首页 > 其他分享 >Kubernetes hpa

Kubernetes hpa

时间:2023-06-15 14:11:27浏览次数:45  
标签:Kubernetes demo 30 cluster deployment hpa HPA

Kubernetes hpa 

 

 

 

Kubernetes autoscaling basics   What is HPA? How does HPA work? Limitations of HPA EKS Example: How to Implement HPA Deploy a sample application Usage and cost reporting with HPA Summary  

 

Scalability is one of the core benefits of Kubernetes (K8s). In order to get the most out of this benefit (and use K8s effectively), you need a solid understanding of how Kubernetes autoscaling works. In our previous post[link], we covered Vertical Pod Autoscaling (VPA). Here, we’ll take a deep dive on the topic of Horizontal Pod Autoscaling (HPA) in Kubernetes. We’ll define HPA, explain how it works, and provide a detailed hands-on tutorial to walk you through a sample project using HPA.

Kubernetes autoscaling basics

Before we go in-depth on HPA, we need to review Kubernetes autoscaling in general. Autoscaling is a method of automatically scaling K8s workloads up or down based on historical resource usage. Autoscaling in Kubernetes has three dimensions:

  1. Horizontal Pod Autoscaler (HPA):adjusts the number of replicas of an application.
  2. Cluster Autoscaler:adjusts the number of nodes of a cluster.
  3. Vertical Pod Autoscaler (VPA):adjusts the resource requests and limits of a container.

The different autoscalers work at one of two Kubernetes layers

  • Pod level:The HPA and VPA methods take place at the pod level. Both HPA and VPA will scale the available resources or instances of the container.
  • Cluster level:The Cluster Autoscaler falls under the Cluster level, where it scales up or down the number of nodes inside your cluster.

Now that we have summarized the basics, let’s take a closer look at HPA.

What is HPA?

HPA is a form of autoscaling that increases or decreases the number of pods in a replication controller, deployment, replica set, or stateful set based on CPU utilization—the scaling is horizontal because it affects the number of instances rather than the resources allocated to a single container.

HPA can make scaling decisions based on custom or externally provided metrics and works automatically after initial configuration. All you need to do is define the MIN and MAX number of replicas.

Once configured, the Horizontal Pod Autoscaler controller is in charge of checking the metrics and then scaling your replicas up or down accordingly. By default, HPA checks metrics every 15 seconds.

To check metrics, HPA depends on another Kubernetes resource known as the Metrics Server. The Metrics Server provides standard resource usage measurement data by capturing data from “kubernetes.summary_api” such as CPU and memory usage for nodes and pods. It can also provide access to custom metrics (that can be collected from an external source) like the number of active sessions on a load balancer indicating traffic volume.

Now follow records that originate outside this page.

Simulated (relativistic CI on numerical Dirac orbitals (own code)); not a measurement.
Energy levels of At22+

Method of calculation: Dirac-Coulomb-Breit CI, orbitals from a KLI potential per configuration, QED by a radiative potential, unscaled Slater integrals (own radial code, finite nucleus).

While the HPA scaling process is automatic, you can also help account for predictable load fluctuations in some cases. For example, you can:

  • Adjust replica count based on the time of the day.
  • Set different capacity requirements for weekends or off-peak hours.
  • Implement an event-based replica capacity schedule (such as increasing capacity upon a code release).

How does HPA work?

 

Overview of HPA

In simple terms, HPA works in a “check, update, check again” style loop. Here’s how each of the steps in that loop work.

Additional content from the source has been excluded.